Exhibit (d)(9)
NONCOMPETITION AGREEMENT
THIS AGREEMENT, dated as of October 15, 2023, is made by and between Carl Raimond (the “Employee”), and Thermo Fisher Scientific Inc., a Delaware corporation whose principal offices are located at 168 Third Avenue, Waltham, Massachusetts 02451 (“Employer”).
WHEREAS, Employer has developed and continues to develop and use certain trade secrets, customer lists and other proprietary and confidential information and data, which Employer has spent a substantial amount of time, effort and money, and will continue to do so in the future, to develop or acquire and to promote and increase the related good-will.
NOW, THEREFORE, in consideration of Employee’s new employment or continued employment by Employer or a subsidiary or affiliate thereof, and Employee’s compensation, in particular additional valuable consideration including, but not limited to Employee’s eligibility to participate in Employer’s Executive severance plans, Employee’s eligibility to receive equity compensation awards, and Employee’s access to Confidential Information and Trade Secrets belonging to Employer (as defined in the Company Information and Invention Agreement, the Information and Technology Agreement, or any predecessor agreement Employee may have signed, collectively referred to hereinafter as “Company Information and Invention Agreement”), and for other good and sufficient consideration, which is conditioned, at least in part, upon Employee’s execution and delivery of this Agreement, Employee understands and agrees to the following:
Section 1. Employee recognizes and acknowledges that it is essential for the proper protection of Employer’s legitimate business interests that Employee be restrained for a reasonable period following the termination of Employee’s employment with Employer, either voluntarily or involuntarily, from competing with Employer as set forth below.

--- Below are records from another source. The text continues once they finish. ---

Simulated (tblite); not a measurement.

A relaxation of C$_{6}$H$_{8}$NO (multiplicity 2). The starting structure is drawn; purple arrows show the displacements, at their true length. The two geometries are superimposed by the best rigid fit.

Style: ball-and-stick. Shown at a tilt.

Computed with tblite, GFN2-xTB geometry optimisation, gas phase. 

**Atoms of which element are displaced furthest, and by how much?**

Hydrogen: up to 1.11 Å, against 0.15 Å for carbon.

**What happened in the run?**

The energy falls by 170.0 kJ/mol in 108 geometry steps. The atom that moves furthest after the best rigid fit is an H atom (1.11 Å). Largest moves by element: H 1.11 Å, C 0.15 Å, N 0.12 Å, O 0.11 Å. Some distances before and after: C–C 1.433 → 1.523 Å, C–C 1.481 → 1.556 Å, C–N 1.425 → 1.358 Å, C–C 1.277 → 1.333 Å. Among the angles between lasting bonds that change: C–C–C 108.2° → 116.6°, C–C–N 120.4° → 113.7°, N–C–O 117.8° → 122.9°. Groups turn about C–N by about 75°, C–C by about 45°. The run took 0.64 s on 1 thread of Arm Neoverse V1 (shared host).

Employee acknowledges and agrees that during the term of Employee’s employment with Employer, and for a period of twelve (12) months thereafter, Employee will not, directly or indirectly, engage, participate or invest in or be employed by any business within the Restricted Area, as defined below, which: (i) develops or manufactures products which are competitive with or similar to products developed or manufactured by Employer; (ii) distributes, markets or otherwise sells, either through a direct sales force or through the use of the Internet, products manufactured by others which are competitive with or similar to products distributed, marketed or sold by Employer; or (iii) provide services, including the use of the Internet to sell, market or distribute products, which are competitive with or similar to services provided by Employer, including, in each case, any products or services Employer has under development or which are the subject of active planning at any time during the term of Employee’s employment. The foregoing restrictions shall apply regardless of the capacity in which Employee engages, participates or invests in or is employed by a given business, whether as owner, partner, shareholder, consultant, agent, employee, co-venturer or otherwise. Employee further agrees that in the event Employee breaches his or her fiduciary duty to Employer or unlawfully takes Employer property, the restrictions in this Section 1 shall be extended to twenty-four (24) months.
“Restricted Area” shall mean each state and territory of the United States of America and each country of the world outside of the United States of America in which Employer had developed, marketed, sold and/or distributed its products and/or services within the last two (2) years of Employee’s employment.
Section 2. During the term of Employee’s employment with Employer and for a period of twelve (12) months after termination of Employee’s employment with Employer for any reason, Employee will not: (i) employ, hire, solicit, induce or identify for employment or attempt to employ, hire, solicit, induce or identify for employment, directly or indirectly, any employee(s) of Employer to leave his or her employment and become an employee, consultant or representative of any other entity including, but not limited to, Employee’s new employer, if any; and/or (ii) solicit, aid in or encourage the solicitation of, contract with, aid in or encourage the contracting with, service, or contact any person or entity which is or was, within the two (2) years prior to Employee’s termination of employment with Employer, a customer or client of Employer, for purposes of marketing, offering or selling a product or service competitive with Employer.
Section 3. For the period of twelve (12) months immediately following the end of Employee’s employment by Employer, Employee will inform each new employer, prior to accepting employment, of the existence of this Agreement and provide that employer with a copy of this Agreement.